JEE Quadratics

From $f(x) = ax^2-(3+2a)x+6 = (ax-3)(x-2)$ , we note that the roots of $f(x)$ are $\dfrac 3a$ and $2$ . The three negative integral roots must come from $\dfrac 3a$ within the range $[-4,-3)$ . That is:

$\begin{aligned} -4 \le & \frac 3a < -3 \\ - \frac 14 \ge & \frac a3 > -\frac 13 \\ - \frac 34 \ge & a > -1 \end{aligned}$

$\implies c = - 1$ , $d = - \frac 34$ and $c^2 + 16d^2 = 1 + 9 = \boxed{10}$

Notice that $f(2)=0$ , by thinking of the graph of $f(x)$ we can find that the other root will lie between $[-4,-3)$ .

So, by solving $f(-4)≤0$ and $f(-3)>0$ we get $\left(-1,-\frac{3}{4}\right]$ .

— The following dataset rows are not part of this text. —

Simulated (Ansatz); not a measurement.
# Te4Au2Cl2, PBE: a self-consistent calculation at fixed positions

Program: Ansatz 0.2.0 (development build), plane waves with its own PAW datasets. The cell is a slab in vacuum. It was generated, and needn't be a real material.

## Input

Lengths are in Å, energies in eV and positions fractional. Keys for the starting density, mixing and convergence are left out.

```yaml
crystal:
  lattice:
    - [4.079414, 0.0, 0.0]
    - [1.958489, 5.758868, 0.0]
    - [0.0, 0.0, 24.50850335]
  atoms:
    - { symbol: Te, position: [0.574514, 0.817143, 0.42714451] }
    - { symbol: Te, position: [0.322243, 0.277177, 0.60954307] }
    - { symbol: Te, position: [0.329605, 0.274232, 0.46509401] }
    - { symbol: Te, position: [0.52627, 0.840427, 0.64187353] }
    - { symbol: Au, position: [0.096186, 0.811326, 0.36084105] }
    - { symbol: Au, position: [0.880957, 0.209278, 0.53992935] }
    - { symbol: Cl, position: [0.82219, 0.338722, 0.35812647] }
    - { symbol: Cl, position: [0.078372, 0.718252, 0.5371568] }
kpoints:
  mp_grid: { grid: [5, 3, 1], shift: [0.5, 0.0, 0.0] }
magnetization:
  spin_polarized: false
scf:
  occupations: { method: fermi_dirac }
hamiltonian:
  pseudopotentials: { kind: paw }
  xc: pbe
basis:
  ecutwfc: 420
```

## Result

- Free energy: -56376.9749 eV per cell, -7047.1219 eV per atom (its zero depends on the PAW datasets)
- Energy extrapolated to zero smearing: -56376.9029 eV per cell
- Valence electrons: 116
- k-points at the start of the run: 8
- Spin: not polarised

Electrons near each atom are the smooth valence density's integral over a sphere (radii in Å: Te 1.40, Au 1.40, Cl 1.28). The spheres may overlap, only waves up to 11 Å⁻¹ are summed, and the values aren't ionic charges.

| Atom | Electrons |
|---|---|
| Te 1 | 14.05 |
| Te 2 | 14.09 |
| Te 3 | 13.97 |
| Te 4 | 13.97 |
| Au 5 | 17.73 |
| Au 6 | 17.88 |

$\Rightarrow (-1)^2+16\left(-\frac{3}{4}\right)^2=1+9=\boxed{10}$

f(2)=0 There fore |p| where p is negative root should be at a distance b/w 3,4 from origin ,by solving we get root as 3/a where a is -ve, |3/a|>3,|3/a|<4 solving these 2 we get answer as 10.